Pew report: Record numbers of Latinos in U.S. colleges, public schools

Some other figures from the report:

  • The number of white students in college jumped 3% between 2010 and 2011, from 7.66 million to 7.88 million. Meanwhile, the Asian student population plummeted 8%, from 811,000 to 748,000, in that same time.
  • While Latinos make up 25% of the public elementary school rolls, compared to blacks, who compose 14%, the numbers are closer once kids move to high school: Latinos 21% and blacks 16%.
  • There were 2.1 million Latino students in U.S. colleges last year, a 15% increase over 2010. The number increased 24% the year before. Latino enrollment made up 74% of the growth in total enrollments last year.
  • Last year marked the first time more Latinos than blacks enrolled at U.S. colleges and universities, but they have outnumbered blacks at two-year colleges since 2010.
  • Whites still rank No. 1 in high school completion, with at least 86% for the last 20 years, but Latinos and African-Americans are both closing the gap. While 88.3% of whites completed high school in 2011, 76.3% of Latinos and 81.4% of blacks could make the same claim. In 1993, the gap was far greater among whites (86.8%), Latinos (60.9%) and blacks (74.9%).

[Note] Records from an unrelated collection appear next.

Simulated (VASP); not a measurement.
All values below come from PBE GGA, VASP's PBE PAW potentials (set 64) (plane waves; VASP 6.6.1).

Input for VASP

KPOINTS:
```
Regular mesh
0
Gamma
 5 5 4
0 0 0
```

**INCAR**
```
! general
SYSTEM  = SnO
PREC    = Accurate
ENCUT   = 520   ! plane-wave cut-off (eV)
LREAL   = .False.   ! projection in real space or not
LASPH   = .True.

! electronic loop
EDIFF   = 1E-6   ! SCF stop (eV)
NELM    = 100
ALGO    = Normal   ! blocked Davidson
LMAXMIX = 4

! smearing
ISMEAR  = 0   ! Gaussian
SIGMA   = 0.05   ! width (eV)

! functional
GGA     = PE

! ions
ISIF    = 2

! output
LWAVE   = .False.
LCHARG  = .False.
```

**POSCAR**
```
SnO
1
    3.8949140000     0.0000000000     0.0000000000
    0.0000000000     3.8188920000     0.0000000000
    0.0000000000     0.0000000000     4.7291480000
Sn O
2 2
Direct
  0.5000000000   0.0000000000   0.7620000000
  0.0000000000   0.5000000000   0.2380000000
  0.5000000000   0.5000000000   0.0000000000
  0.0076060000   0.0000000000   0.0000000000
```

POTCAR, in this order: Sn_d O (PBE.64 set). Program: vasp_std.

  • Despite a student population almost triple that of Hispanics, whites had a similar number of dropouts last year: 1 million out of 17.63 million white students and 975,000 out of 5.97 million Latino students.
  • With 1.72 million degrees (68.83% of all those conferred), whites earned more than twice as many bachelor’s and associate degrees as the other three groups combined – blacks (278,749 or 11.15%), Latinos (252,527 or 10.1%) and Asians (161,443 or 6.5%) – according to 2010 statistics. Whites, of course, make up roughly 72% of the U.S. population, compared with Latinos (about 16%) blacks (about 13%) and Asians (about 5%).